Introduction

Relax-and-Recover (ReaR) is the leading Open Source bare metal disaster recovery solution. It is a modular framework with many ready-to-go workflows for common situations.

Note

Relax-and-Recover (ReaR) software package has been added to the core of Red Hat's Enterprise Linux and SuSe did the same for their SLES Operating Systems. Furthermore, Debian and Ubuntu also provide packages of ReaR to download from their repositories. However, be aware if you are using one of these vendors ReaR package it might not be the latest packages the upstream provides on their download page. On the other hand, if you want to have support from your vendor directly then only use the ReaR package they provide. If there is a serious bug then the vendors will open an issue with the upstream project.
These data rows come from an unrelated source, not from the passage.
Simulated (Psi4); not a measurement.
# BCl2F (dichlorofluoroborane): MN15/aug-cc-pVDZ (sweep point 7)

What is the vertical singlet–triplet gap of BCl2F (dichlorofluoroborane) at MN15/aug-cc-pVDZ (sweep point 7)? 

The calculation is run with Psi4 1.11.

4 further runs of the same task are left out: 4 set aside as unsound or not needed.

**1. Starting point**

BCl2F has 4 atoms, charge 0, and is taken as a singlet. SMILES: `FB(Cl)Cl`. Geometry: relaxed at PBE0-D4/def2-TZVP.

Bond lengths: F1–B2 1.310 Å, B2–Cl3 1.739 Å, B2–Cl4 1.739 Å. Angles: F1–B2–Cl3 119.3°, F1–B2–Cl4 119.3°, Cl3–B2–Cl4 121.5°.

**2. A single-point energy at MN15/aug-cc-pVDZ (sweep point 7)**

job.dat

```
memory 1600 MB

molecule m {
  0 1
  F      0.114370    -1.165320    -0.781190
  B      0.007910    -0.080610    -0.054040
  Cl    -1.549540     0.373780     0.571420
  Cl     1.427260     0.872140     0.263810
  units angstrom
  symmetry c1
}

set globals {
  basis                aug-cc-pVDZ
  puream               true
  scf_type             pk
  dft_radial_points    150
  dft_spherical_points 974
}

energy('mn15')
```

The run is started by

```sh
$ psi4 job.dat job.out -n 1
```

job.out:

Relax-and-Recover produces a bootable image which can recreate the system's original storage layout. Once that is done it initiates a restore from backup. Since the storage layout can be modified prior to recovery, and disimilar hardware and virtualization is supported, Relax-and-Recover offers the flexibility to be used for complex system migrations.

Currently Relax-and-Recover supports various boot media (incl. ISO, PXE, OBDR tape, USB or eSATA storage), a variety of network protocols (incl. sftp, ftp, http, nfs, cifs) as well as a multitude of backup strategies (incl. IBM TSM, Micro Focus Data Protector, Symantec NetBackup, EMC NetWorker [Legato], SEP Sesam, Galaxy [Simpana], Bacula, Bareos, RBME, rsync, duplicity, Borg).

Relax-and-Recover was designed to be easy to set up, requires no maintenance and is there to assist when disaster strikes. Its setup-and-forget nature removes any excuse for not having a disaster recovery solution implemented.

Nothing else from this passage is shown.